At NM 9700 6330, on an isolated rocky ridge, running NW-SE, known as Torr an Duin, are the remains of a fort.

The highest (SE) part of the ridge, measuring c. 40.0m by c. 15.0m, has been defended by a wall which can be traced in the NW, N, and NE, where the base course of the outer face is visible intermittently. A quantity of tumble at the base of the cliffs elsewhere suggests that the wall continued around the cliff top, but there is now no trace of it.

At a lower level to the NW and along the NE side of the ridge is a further wall, now visible as a turf- covered bank spread to c. 3.0m and c. 0.5m high. It is uncertain how or where it was joined to the main wall, but it may be a continuation of the wall marked A-B on plan. At its NW extremity is an excavation made by Reid (1909) in 1908 where he found an "exceptionally strong wall of two courses with masses of vitrified material inside it." The excavation is now overgrown and no vitrified material can be seen but two earthfast stones here may be of the inner and outer faces giving a wall thickness of 2.3m.

The change in level between the walls is noted by Reid as a partly artificial ditch, but it appears to be natural.

Feachem (1963), and Reid, who writes them off as cattle pens, note several "mound marked enclosures" to the W of the fort, but there is nothing here but natural formations.
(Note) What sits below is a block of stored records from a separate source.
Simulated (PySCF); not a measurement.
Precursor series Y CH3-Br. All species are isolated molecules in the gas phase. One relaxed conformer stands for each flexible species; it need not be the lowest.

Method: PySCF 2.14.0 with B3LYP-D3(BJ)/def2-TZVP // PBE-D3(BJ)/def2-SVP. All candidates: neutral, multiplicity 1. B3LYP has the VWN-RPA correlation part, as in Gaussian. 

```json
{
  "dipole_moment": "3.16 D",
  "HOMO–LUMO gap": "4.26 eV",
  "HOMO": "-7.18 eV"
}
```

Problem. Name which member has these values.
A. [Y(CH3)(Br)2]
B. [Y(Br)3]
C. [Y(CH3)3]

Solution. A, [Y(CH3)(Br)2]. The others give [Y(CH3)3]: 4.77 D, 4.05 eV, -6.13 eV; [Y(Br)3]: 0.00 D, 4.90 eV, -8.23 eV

Reid notes the entrance to the fort "in its E end, a door check being cut into the rock a third of the way up the path, and inside the barrier a quarry-like clearing, possibly a pen for animals,". The entrance cannot now be located, but it would probably be in the NW at the easiest approach. The alleged door check was not located but the quarry-like clearing is a sub-rectangular shelf in the SE slope of the ridge, with traces of walling around it, and is probably a sheep pen associated with depopulated activities at the S base of the ridge.

Surveyed at 1:10,000.

A Reid 1909; R W Feachem 1963; Visited by OS (R L) 7 May 1970.

(NM 9700 6330) Fort (NR)

OS 1:10,000 map, (1975)

Fort, Torr an Duin: The summit of Torr an Duin, a narrow rocky ridge rosing to a height of some 25m above the N shore of Loch nan Gobhar, is occupied by the remains of a univallate stone-walled fort. On the NE, SE and SW sides precipitous rocky slopes afford strong natural protection, but a more gentle, although rock-studded, incline provides relatively easy access from the NW. The fort measures approximately 45m by 12m internally and has been defended by a stone wall, which survives on the N half of the perimeter as a low grass-grown band of stony debris, ranging from about 1m to 3.3m in thickness. At various points, and particularly on the NW, short stretches and individual stones of the outer face have been preserved in situ, as shown on the plan; no inner facing-stones can, however, be seen. Elsewhere the wall appears to have collapsed down the steep sides of the ridge, and a considerable amount of debris has accumulated at the foot of the slope on the SW.

When excavation was carried out in 1908, it is recorded (Reid 1909) that a large amount of vitrified material was recovered from a 'remarkable tumulus' at the W end of the fort, although none was found in any of the other sections cut through the defences. The only vitrifaction to be seen on the date of visit was a single lump found lying in tumbled debris at the foot of the SW slope. However, comparison of the published plan with the surviving remains makes it tolerably clear that the excavator had overestimated the length of the fort, and the source of vitrified stone thus lay approximately 30m NW of its E end. Whether the vitrifaction discovered in 1908 came from an outer wall, now totally obscured, or from the main wall cannot now be determined, but the latter alternative seems more likely.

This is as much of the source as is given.